It's very satisfying to finish something isn't it? I'm not the only one being productive though - Anne has recently finished her Creative Sketchbooks course with us and was kind enough to let me share a few images of her hand made sketchbooks with you.

She's produced some beautiful prints and put them to great use as pages and book covers.

Thank you Anne!

It's good to get out and about to recharge the batteries from time to time and this last week Laura and I also escaped the office to visit the current exhibition at Bilston Craft Gallery. If you'd like to see a few pictures please drop by her blog.

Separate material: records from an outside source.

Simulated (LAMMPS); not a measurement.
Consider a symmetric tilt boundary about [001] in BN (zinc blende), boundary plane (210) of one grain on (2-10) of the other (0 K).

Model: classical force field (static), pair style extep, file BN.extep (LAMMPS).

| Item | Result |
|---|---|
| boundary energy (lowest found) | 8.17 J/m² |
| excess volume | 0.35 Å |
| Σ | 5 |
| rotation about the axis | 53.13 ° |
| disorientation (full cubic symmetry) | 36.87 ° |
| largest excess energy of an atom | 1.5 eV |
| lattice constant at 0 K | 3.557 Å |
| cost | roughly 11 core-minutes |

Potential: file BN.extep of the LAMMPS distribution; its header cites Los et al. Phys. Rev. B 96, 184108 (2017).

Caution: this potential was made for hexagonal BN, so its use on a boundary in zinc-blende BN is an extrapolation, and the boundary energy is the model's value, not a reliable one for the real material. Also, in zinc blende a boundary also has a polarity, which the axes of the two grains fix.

I'll write with more news soon. Thanks for reading - Linda

Wednesday, 18 September 2013

Mellow fruitfulness

The damson harvest is upon us but it may take a little longer than usual this year.

You can never start them helping too early can you?

Getting her to relinquish the fruit and throw it in the bag wasn't so easy though!

This was what we were after - lovely purply blue damsons and a few little red plums.

Never one to hang about, here's the pot bubbling away just minutes later. I simmer the fruit until it's soft enough to push through a sieve. I hate the stones and the skin! When I have a smooth puree I add sugar and boil until setting point is reached. Using a thermometer takes all the guess work away and makes sure I get a lovely concentrated jelly to eat with cheese. Bring on the Brie!!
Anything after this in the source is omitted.